Firstly, obviously the location where we would check the health statuses. Besides that, we need to create a new Tutor plugin to auto-create the monitors for an instance. Other than that, not much. The software would report directly to OpsGenie, so we can use the same tooling as we got used to.

When would the change happen?

I’m in the process of setting up the monitoring instance in a DigitalOcean region where we have no instances. However, the tutor plugin will not be created until the next sprint. (i.e., we are planning to work on the plugin the next sprint).

Log time to: SE-6167

demid · May 2, 2025, 1:38pm

@gabor, while I agree that NewRelic’s UI is terrible and there are other problems with it (including, probably, price?), it has proven to be very stable for some of our clients. In fact, I’ve never seen any false-positive alerts for HMS (@Agrendalath, please correct me if I’m wrong). I’ve replicated the HMS’s setup to monitor Aquent’s instance and it seems to be stable too. I’m not entirely sure, but I think the key difference between how we monitor instances in our shared cluster and HMS is that the latter is pinged from three different locations instead of one and has a different alert condition type.

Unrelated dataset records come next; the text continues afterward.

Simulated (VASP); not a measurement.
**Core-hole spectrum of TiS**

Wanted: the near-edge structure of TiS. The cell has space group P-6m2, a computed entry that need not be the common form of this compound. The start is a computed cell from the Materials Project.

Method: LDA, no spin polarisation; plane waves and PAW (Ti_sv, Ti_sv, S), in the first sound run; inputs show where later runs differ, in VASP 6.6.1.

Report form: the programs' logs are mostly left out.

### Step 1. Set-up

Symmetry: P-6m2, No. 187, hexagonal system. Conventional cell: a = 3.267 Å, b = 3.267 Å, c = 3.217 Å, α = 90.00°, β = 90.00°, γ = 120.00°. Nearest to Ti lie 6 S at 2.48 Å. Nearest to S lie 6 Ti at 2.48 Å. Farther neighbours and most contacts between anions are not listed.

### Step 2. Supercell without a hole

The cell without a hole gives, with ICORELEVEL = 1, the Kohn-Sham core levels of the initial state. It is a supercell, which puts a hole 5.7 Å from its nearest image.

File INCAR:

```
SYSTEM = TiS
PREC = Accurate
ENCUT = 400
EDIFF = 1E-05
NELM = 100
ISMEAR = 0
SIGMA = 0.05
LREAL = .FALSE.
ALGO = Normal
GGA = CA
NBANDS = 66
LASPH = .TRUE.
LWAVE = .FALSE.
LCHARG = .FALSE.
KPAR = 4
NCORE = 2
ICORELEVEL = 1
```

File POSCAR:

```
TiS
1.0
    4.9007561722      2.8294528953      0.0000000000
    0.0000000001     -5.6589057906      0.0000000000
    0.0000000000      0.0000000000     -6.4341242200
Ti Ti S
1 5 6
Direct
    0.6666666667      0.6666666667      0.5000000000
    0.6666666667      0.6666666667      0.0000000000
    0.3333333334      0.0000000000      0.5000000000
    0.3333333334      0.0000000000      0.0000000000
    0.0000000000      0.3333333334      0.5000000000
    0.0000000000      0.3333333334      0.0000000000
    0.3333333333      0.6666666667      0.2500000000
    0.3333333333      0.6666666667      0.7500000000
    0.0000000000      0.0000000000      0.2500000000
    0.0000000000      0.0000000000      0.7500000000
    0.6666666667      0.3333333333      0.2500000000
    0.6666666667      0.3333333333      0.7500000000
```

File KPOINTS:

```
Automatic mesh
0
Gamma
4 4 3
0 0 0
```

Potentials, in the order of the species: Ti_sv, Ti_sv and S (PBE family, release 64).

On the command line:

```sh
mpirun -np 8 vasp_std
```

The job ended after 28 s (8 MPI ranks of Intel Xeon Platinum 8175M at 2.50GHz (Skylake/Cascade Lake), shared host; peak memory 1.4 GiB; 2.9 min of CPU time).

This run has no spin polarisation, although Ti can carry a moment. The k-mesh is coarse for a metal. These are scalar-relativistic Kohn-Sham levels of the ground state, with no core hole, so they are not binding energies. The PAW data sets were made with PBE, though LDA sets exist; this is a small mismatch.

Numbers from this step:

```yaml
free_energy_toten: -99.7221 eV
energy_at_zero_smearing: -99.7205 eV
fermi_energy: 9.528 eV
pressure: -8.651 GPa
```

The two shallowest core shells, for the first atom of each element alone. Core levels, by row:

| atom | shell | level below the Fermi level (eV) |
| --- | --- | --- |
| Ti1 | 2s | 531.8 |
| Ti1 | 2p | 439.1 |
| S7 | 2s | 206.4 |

gabor · May 2, 2025, 1:57pm

So you say that basically the flaky behavior is not experienced, because of the multi-regional monitoring? I was under the impression all Grove-based instances are using tutor-contrib-newrelic plugin, so registered the same way everywhere. What’s the difference then? Is the client uses synthetic monitoring or something else?

maxim · May 2, 2025, 2:03pm

I could be wrong, but I remember when we were testing the tutor-contrib-newrelic plugin, I spotted the difference (probably the same one that @demid is referring to) between the monitoring that was setup by hand and the one that was being created by the plugin, and the reply I remember was something about that there is no way to create the same config via the NewRelic API.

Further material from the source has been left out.